The World

Thailand’s Coup Culture

Thai soldiers stand guard after army chief Gen. Prayut Chan-O-Cha met with pro- and anti-government leaders at the Army Club in Bangkok on May 22, 2014. 

Photo by Pornchai Kittiwongsakul/AFP/Getty Images

Coups always seem to come in clusters. And this week, we seem to be having a flurry of coup-related news from around the world. The ongoing chaos in Libya is starting to look more like a slow-motion coup, with the country’s interior ministry announcing today that it is throwing its support behind a renegade ex-general.

In Egypt this weekend, voters will head to the polls for an election whose result is a foregone conclusion. Barring a shocking surprise, Abdel Fattah al-Sisi will be elected president, fully cementing the overthrow of Muslim Brotherhood President Mohamed Morsi last summer—an event that was described internationally as a coup, though many Egyptians object to the term. A poll this week found that a small majority of Egyptians say Morsi’s ouster was justified.  

Then there’s the continuing crisis in Ukraine, which began with the overthrow of President Viktor Yanukovych—an event the Russian government and media invariably describe as a Western-backed extremist coup, though it’s viewed by most people who don’t get their news from RT as a popular uprising against an increasingly autocratic ruler.  

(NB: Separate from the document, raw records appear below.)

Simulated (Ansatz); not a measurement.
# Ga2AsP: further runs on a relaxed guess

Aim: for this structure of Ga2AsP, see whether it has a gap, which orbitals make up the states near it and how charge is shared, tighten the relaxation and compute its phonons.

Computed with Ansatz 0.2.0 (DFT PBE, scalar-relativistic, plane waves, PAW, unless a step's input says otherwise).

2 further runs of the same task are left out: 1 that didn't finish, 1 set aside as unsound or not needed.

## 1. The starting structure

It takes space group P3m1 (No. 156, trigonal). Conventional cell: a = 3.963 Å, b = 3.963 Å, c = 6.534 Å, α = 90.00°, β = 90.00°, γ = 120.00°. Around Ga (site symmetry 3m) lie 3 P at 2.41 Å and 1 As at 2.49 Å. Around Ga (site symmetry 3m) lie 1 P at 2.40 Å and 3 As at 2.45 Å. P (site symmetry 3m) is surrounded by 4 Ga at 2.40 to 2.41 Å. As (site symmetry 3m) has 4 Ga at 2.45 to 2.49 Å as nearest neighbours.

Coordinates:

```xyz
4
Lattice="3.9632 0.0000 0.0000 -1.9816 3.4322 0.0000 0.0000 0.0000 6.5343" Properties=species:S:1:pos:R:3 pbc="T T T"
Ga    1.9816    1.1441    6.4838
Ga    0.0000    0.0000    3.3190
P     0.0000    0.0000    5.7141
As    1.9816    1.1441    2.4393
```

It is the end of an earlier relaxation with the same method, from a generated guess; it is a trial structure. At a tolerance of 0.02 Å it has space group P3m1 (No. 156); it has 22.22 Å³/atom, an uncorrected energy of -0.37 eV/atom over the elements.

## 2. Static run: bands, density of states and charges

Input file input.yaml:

Then, of course, there’s the most blatant case: Thailand. Earlier this week, a week after Prime Minister Yingluck Shinawatra was removed from office by a court ruling, Thailand’s military declared martial law earlier, denying that a coup was taking place. But today the military made it official

The military, which had invited political leaders Thursday for a second day of talks on how to resolve the country’s political deadlock detained the meeting participants instead. The head of the army, Gen. Prayuth Chan-ocha then announced the coup on national television, saying it was “necessary to seize power.”

Mr. Prayuth said the coup was launched “in order to bring the situation back to normal quickly” and to “reform the political structure, the economy and the society.”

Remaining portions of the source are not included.